Like its long-gone Kansas City counterparts -- The Wishbone, The Green Parrot -- this family-owned restaurant served family-style chicken dinners, back when innocent diners didn't give a crap about carbohydrates, starches or trans fatty acids ("More mashed potatoes, honey?"). A salad -- dripping with homemade dressing -- was something you ate before dinner, not as dinner.
The Frog Pond croaked decades ago, but I can still remember the yeasty aroma and pillowy softness of the freshly baked biscuits; the crunchy surface of the pan-fried chicken; the velvety, peppery gravy dripping down a mound of fluffy whipped potatoes.
I thought about those happy times again recently when I remembered that several months ago, when I was driving to Leavenworth to eat lunch at one of the area's last remaining Nu-Way hamburger joints (Mouthing Off, December 25, 2003), I had caught a glimpse of an alluring sign as I whizzed along Highway 7: Fried Chicken Dinners. It was posted outside what looked like an old roadhouse to the right of the highway. My friends Bob and Ned were in the car with me, and they snapped to attention when I yelled at them, "Turn around and get the name of that restaurant!"
Bob caught a glimpse of the sign before we crested over a hill. He scribbled the name on my pad: The Overlook.
"The Overlook?" Ned snorted. "It doesn't look over anything except this crummy highway and the pastures of Lansing, Kansas."
OK, so the citified Ned didn't necessarily appreciate the American pastoral landscape. But I did. After all, if we'd kept going, this particular highway would have led us past the storied prison and all the way to historic Fort Leavenworth! Besides, less than a mile from the Overlook is a "gentleman's club" called Whispers (which stays open quite late but only serves lunch), and any neighborhood that attracts "gentlemen" can't be too much of a backwater, can it?
Several weeks later, though, on the night that Bob, our friend Patsy and I ventured back onto K-7, we were hungry for a much different sort of breast. We wanted fried fowl and hoped that the Overlook would do this classic dish right. Patsy had a positive feeling about the place the minute we drove into the parking lot.

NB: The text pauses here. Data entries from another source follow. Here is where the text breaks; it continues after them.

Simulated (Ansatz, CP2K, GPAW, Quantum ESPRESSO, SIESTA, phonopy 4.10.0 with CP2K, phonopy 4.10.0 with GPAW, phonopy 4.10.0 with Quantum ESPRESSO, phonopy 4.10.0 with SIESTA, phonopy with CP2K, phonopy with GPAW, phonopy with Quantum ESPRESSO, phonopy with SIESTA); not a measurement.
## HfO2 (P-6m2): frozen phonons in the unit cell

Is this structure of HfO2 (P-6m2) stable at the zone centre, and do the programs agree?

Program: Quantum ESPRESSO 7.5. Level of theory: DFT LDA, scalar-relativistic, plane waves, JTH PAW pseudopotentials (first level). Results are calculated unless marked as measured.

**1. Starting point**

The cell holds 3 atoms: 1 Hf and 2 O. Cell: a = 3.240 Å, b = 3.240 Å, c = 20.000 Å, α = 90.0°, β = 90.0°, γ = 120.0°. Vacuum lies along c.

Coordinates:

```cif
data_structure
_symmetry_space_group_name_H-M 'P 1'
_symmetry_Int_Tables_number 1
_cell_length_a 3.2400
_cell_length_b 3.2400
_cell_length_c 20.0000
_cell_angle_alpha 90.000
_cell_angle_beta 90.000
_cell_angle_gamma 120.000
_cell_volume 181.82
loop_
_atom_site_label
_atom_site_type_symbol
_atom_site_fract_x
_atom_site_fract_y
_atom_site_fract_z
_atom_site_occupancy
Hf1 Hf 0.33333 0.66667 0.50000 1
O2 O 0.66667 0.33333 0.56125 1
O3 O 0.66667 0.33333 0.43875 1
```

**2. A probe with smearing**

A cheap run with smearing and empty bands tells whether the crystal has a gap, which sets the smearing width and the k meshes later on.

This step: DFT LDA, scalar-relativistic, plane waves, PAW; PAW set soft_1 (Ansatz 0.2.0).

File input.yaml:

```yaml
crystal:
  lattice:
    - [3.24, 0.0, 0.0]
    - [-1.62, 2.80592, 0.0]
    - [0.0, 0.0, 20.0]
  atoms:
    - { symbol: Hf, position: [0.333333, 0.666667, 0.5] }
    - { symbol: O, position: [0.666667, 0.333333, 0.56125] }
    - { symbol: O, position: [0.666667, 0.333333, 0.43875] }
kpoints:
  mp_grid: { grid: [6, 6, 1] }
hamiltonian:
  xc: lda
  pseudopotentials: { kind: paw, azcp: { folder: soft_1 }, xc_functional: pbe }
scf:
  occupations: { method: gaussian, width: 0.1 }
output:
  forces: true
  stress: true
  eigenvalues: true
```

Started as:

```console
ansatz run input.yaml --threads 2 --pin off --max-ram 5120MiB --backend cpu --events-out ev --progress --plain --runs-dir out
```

"Look at those two incredibly fat women coming out of the restaurant," she said. "That's got to be a good sign."
We could smell the perfume of bubbling cooking oil -- the Overlook's bird is deep-fried -- from all the way out in the parking lot. We couldn't get to the front door soon enough.
Other restaurants and bars have staked their claims in this building over the years, but the 3-year-old Overlook is the first to serve fried chicken, chops and steaks. It's not a glamorous place, but it's certainly comfortable. Just inside the door is a dimly lighted, narrow lounge area where bowls of shelled peanuts sit on the bar; hanging from the ceiling is one of those beer fixtures with a miniature horse-drawn beer wagon artfully rotating in a clear plastic bubble. The main dining room is as spacious as a barn, with a soaring roofline and whirling ceiling fans.